The Roofline Model is a modern tool that helps hardware and software developers understand how their code is working in terms of data movement and computational demands. The model also reveals useful insights into hardware bottlenecks by assessing the code performance in relation to peak theoretical performance. Analysis using the Roofline Model can pinpoint when an application is bound by limitations on memory bandwidth, compute resources, or other factors.
Figure 1. The Roofline Model plots application performance in relation to available system resources.
Figure 1 shows a Roofline model, where the Y axis represents performance as measured in operations per second, and the X axis represents arithmetic intensity, or the number of operations performed per byte of data moved from memory to the processor. The Roofline itself consists of two parts, one part that is sloped, and one part that is flat. The sloped part of the line is related to the memory bandwidth that a processor has available to it, and the flat part represents the computational resources (e.g., number of compute engines) available to the processor. Together, these two segments define the peak performance achievable by the processor when running applications that are limited by memory bandwidth, and those that are limited by computational resources. Different applications can be plotted on against a processor’s Roofline, with their position depending on how much the performance depends on memory bandwidth, or how much they depend on compute resources. Applications nearer to the sloped part of the roofline are limited more by memory bandwidth, and those that are nearer to the flat part of the roofline are limited more by the available compute resources.
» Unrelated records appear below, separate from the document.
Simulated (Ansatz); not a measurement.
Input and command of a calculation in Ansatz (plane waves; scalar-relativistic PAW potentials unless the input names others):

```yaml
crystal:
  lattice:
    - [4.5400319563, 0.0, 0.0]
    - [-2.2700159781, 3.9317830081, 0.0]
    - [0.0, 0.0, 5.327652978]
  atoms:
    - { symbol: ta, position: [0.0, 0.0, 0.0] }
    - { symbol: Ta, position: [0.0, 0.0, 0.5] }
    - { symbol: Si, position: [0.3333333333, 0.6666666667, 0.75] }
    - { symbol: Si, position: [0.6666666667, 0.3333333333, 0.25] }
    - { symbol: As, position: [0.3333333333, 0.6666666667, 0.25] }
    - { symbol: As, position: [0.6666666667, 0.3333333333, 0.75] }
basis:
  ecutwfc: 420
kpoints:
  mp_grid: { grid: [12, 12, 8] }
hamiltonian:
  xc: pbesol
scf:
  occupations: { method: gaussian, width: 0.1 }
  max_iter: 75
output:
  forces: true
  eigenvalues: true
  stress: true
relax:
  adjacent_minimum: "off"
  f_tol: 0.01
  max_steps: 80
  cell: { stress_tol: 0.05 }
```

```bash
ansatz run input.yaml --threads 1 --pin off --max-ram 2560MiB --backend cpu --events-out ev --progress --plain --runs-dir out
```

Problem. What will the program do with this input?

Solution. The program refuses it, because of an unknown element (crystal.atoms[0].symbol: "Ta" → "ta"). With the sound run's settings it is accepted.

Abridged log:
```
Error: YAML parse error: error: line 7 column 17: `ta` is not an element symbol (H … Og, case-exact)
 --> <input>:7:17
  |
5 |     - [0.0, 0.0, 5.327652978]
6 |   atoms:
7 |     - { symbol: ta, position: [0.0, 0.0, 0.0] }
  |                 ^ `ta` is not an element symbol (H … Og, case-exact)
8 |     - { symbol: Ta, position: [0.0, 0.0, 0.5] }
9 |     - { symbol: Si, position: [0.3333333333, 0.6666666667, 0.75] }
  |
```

Figure 2. Mapping applications against a roofline shows when workloads are limited by memory bandwidth or compute resources.
Figure 2 illustrates how different applications can map to a processor’s roofline. In this figure, Application 3 lies close to the flat part of the roofline, indicating that it is limited more by the available compute resources in the processor. This application could likely achieve even higher performance if more compute resources were available. Application 1 lies closer to the sloped part of the roofline, indicating that it is limited more by lack of memory bandwidth. This application could likely achieve higher performance if more memory bandwidth were available to the processor. And finally, Application 2 lies close to both the sloped part of the roofline and the flat part of the roofline, indicating that it is limited by both memory bandwidth and compute resources. It has been shown that for specialized AI processors, many applications are sitting closer to the sloped part of the curve, indicating that lack of memory bandwidth is increasingly limiting AI application performance. The growing deficiency in memory bandwidth compared to computation performance is resulting in an AI memory gap.
Memory-Bandwidth Challenges: Autonomous Driving
Closing this memory gap is extremely important to enable future AI and machine-learning applications in the cloud and at the edge, if future generations of services are to deliver the response times users will expect and need. The challenges presented by autonomous driving, as systems and services evolve quickly from advanced driver-assistance modes to fully self-driving vehicles, offer a complex and demanding example.
The services emerging to support higher levels of autonomous driving are bringing together intelligent systems from the cloud to the edge. In-vehicle hardware and software platforms must quickly execute intensive calculations and implement decisions in near real-time. Applications in the cloud will handle data collection and management, analytics, and the generation of new and updated services including the training of new neural networks to be deployed over the air. As sensors in and around autonomous vehicles gather more and more data, interactions between the cloud, the edge, and autonomous vehicles will grow, with data-management, analysis, simulation, and deep learning taking place in the cloud, and low-latency computation performed on intelligent edge platforms and in the cars themselves. Micron estimates that SAE Level 3 and 4 autonomous-driving systems will demand 512GB/s – 1024GB/s of memory bandwidth, with fully autonomous vehicles projected to require even higher levels.
Closing the Gap
Memory systems are struggling to keep up with the ever-increasing demands of modern processors. While GPU throughput has increased by a factor of about 32 in the past nine years, memory system bandwidth has only increased 13-fold, causing the processor-memory gap to grow. To restore balance between processing and data-delivery speeds, and thus improve application performance and efficiency, a much larger increase in memory performance is needed. Two newer memory technologies that can be considered to meet these challenges in AI and high-performance systems are high-bandwidth memory (HBM) and the latest-generation graphics memory, GDDR6.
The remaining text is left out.